Deloitte | Data Engineer (Databricks/PySpark Developer) | 5 YOE



Round 1: Technical Interview

1. SQL Query:

🔹Problem: Find the names of managers who have at least 7 employees directly reporting to them.

Sample Query: SELECT emp_name FROM employees WHERE emp_id IN ( SELECT manager_id

  FROM employees GROUP BY manager_id HAVING COUNT(emp_id) >= 7);

🔹Problem: Fetch the rows with the highest scores for each student in a year.

Input:

name year scores

xyz 2018 560

abc 2020 700

def 2016 400

xyz 2019 580

abc 2018 800

def 2017 500

Output:

xyz 2019 580

def 2017 500

🔹LAG Function to Find Previous Year's Scores:

Input:

xyz 2018 560

xyz 2019 580

abc 2018 800

abc 2020 700

def 2016 400

def 2017 500

🔹Problem: Aggregate surface areas and calculate cumulative surface area.

Sample Query: SELECT continent, surface_area, surface_area + COALESCE(LAG(surface_area) OVER (PARTITION BY continent ORDER BY surface_area), 0) AS CSA FROM surface_area;

🔹Azure Data Factory Scenarios: Key Concepts: GetMetadata, ForEach, Copy Data.

Round 2: Managerial Round

🔹Normal self-introduction and career background.

🔹Discussion on previous projects with a focus on Spark optimization and Azure services.

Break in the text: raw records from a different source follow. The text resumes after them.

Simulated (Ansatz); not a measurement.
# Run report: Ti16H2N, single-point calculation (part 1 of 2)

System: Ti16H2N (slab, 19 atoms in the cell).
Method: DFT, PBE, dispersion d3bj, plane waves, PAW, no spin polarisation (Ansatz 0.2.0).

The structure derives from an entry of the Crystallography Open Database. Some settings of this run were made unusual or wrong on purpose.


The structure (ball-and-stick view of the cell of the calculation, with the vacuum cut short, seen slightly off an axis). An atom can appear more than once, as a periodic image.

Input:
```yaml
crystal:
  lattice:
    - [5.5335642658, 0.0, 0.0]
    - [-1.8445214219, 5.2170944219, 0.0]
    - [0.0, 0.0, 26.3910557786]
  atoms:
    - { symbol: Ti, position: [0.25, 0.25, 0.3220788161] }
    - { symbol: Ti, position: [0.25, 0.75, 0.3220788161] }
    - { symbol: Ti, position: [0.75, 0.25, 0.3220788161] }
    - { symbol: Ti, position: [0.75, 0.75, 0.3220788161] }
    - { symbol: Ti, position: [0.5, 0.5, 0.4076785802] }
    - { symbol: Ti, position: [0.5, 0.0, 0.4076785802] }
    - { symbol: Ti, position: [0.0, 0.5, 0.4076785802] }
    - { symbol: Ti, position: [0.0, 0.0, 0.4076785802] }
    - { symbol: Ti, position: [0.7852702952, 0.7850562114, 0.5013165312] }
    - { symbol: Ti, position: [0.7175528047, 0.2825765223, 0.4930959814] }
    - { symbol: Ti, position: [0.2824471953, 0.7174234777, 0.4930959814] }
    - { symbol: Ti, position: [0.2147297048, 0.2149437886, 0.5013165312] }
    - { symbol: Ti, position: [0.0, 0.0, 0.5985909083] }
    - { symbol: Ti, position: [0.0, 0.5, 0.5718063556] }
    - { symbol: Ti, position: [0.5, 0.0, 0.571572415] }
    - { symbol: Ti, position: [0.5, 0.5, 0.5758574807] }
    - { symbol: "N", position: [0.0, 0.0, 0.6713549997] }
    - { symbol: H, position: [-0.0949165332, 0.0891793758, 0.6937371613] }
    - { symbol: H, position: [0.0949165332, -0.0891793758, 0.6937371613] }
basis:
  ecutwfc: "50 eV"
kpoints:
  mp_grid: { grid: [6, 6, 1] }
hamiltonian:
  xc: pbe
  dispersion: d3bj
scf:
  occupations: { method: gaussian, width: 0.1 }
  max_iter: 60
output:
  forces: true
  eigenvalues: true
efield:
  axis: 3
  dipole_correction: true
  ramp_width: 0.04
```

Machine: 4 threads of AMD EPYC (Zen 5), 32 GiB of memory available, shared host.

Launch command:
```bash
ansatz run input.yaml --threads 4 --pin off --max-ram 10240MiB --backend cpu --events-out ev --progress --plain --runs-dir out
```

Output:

🔹Specific to Spark performance tuning, optimization techniques, and experience with Azure.

Round 3: Director Interview (Data & AI Unit)

🔹In-depth questions on previous data engineering projects.

🔹SQL Queries Focused on GROUP BY scenarios and aggregate functions.

🔹Scenario-based questions on optimizing workflows and data pipelines in Databricks.